Exception when trying to change StreamingFileSink S3 bucket

2019-08-22 Thread sidhartha saurav
Hi,

We are trying to change our StreamingFileSink S3 bucket, say from s3://
*eu1/output_old* to s3://*eu2/output_new*. When we do so we get an
exception and the taskmanger goes into a restart loop.

We suspect that it tries to restore state and gets the bucketid from saved
state [* final BucketID bucketId =
recoveredState.getBucketId()*]. Flink then tries to read output_old from
eu2 and gets an AccessDeniedError. Rightly so as it has permission for
s3://eu2/output_new and not s3://eu2/output_old. We are not sure why is
Flink trying to access the old bucket and how to avoid this exception.

Logs:

> "S3Committer.java","line":"87","message":"Failed to commit after recovery
output_old/2019-08-22/18/part-3-40134 with MPU ID
7adJKrKCqFJnFhI2agC8BiMnLdHUoaGrIfnhJ00ezgGINvguYJtGmjsp4P64.qkAiC0khB6me7ZuU.qWzC8jTcUvULym1lScNNfkgcoRP2tq4BDIb4.HyMSgAmkmbtj7.
Checking if file was committed before...",

> "Task.java","line":"910","message":"... switched from RUNNING to FAILED."

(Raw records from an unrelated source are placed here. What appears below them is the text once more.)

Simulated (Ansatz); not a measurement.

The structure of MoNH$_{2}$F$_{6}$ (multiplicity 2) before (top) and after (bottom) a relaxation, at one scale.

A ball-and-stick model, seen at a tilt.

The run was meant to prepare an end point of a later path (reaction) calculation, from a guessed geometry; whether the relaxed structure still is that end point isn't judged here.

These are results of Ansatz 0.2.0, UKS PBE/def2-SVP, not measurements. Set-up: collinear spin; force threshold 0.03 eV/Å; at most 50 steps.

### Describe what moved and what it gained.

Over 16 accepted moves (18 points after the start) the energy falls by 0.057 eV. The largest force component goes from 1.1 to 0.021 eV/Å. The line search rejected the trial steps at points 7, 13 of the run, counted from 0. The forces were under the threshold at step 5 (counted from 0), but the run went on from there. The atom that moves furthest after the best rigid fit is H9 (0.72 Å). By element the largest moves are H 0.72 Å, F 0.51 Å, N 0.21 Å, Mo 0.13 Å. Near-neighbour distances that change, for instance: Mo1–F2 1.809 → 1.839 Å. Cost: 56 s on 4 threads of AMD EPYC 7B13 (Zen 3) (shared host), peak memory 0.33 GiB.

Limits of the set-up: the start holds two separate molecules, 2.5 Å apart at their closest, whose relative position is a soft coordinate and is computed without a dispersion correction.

> java.nio.file.AccessDeniedException: output_old/2019-08-22/18/part-3-40134:
getObjectMetadata on output_old/2019-08-22/18/part-3-40134:
org.apache.flink.fs.s3base.shaded.com.amazonaws.services.s3.model.AmazonS3Exception:
Forbidden (Service: Amazon S3; Status Code: 403; Error Code: 403 Forbidden;
Request ID: 79F1AEE53131FB66; S3 Extended Request ID:
8mXPS2r03aaQIp4b+cFSehTMVRleC6k5gAC6/KWmmwMxr3Gxr/jy4gX06ZHH/+P7SRT9uNxtA1U=),
S3 Extended Request ID:
8mXPS2r03aaQIp4b+cFSehTMVRleC6k5gAC6/KWmmwMxr3Gxr/jy4gX06ZHH/+P7SRT9uNxtA1U=:403
Forbidden

flink-taskmanager at
org.apache.flink.fs.shaded.hadoop3.org.apache.hadoop.fs.s3a.S3AUtils.translateException(S3AUtils.java:218)
flink-taskmanager at
org.apache.flink.fs.s3hadoop.HadoopS3AccessHelper.getObjectMetadata(HadoopS3AccessHelper.java:126)
flink-taskmanager at
org.apache.flink.fs.s3.common.writer.S3Committer.commitAfterRecovery(S3Committer.java:92)
flink-taskmanager at
org.apache.flink.streaming.api.functions.sink.filesystem.Bucket.commitRecoveredPendingFiles(Bucket.java:160)
flink-taskmanager at
org.apache.flink.streaming.api.functions.sink.filesystem.Bucket.(Bucket.java:128)
flink-taskmanager at
org.apache.flink.streaming.api.functions.sink.filesystem.Bucket.restore(Bucket.java:396)
flink-taskmanager at
org.apache.flink.streaming.api.functions.sink.filesystem.DefaultBucketFactoryImpl.restoreBucket(DefaultBucketFactoryImpl.java:64)
flink-taskmanager at
org.apache.flink.streaming.api.functions.sink.filesystem.Buckets.handleRestoredBucketState(Buckets.java:177)
flink-taskmanager at
org.apache.flink.streaming.api.functions.sink.filesystem.Buckets.initializeActiveBuckets(Buckets.java:165)
flink-taskmanager at
org.apache.flink.streaming.api.functions.sink.filesystem.Buckets.initializeState(Buckets.java:149)
flink-taskmanager at
org.apache.flink.streaming.api.functions.sink.filesystem.StreamingFileSink.initializeState(StreamingFileSink.java:334)
flink-taskmanager at
org.apache.flink.streaming.util.functions.StreamingFunctionUtils.tryRestoreFunction(StreamingFunctionUtils.java:178)
flink-taskmanager at
org.apache.flink.streaming.util.functions.StreamingFunctionUtils.
*restoreFunctionState*(StreamingFunctionUtils.java:160)
flink-taskmanager at
org.apache.flink.streaming.api.operators.AbstractUdfStreamOperator.initializeState(AbstractUdfStreamOperator.java:96)
flink-taskmanager at
org.apache.flink.streaming.api.operators.AbstractStreamOperator.initializeState(AbstractStreamOperator.java:278)
flink-taskmanager at
org.apache.flink.streaming.runtime.tasks.StreamTask.initializeState(StreamTask.java:738)
flink-taskmanager at
org.apache.flink.streaming.runtime.tasks.StreamTask.invoke(StreamTask.java:289)
flink-taskmanager at
org.apache.flink.runtime.taskmanager.Task.run(Task.java:711)
flink-taskmanager at java.lang.Thread.run(Thread.java:748)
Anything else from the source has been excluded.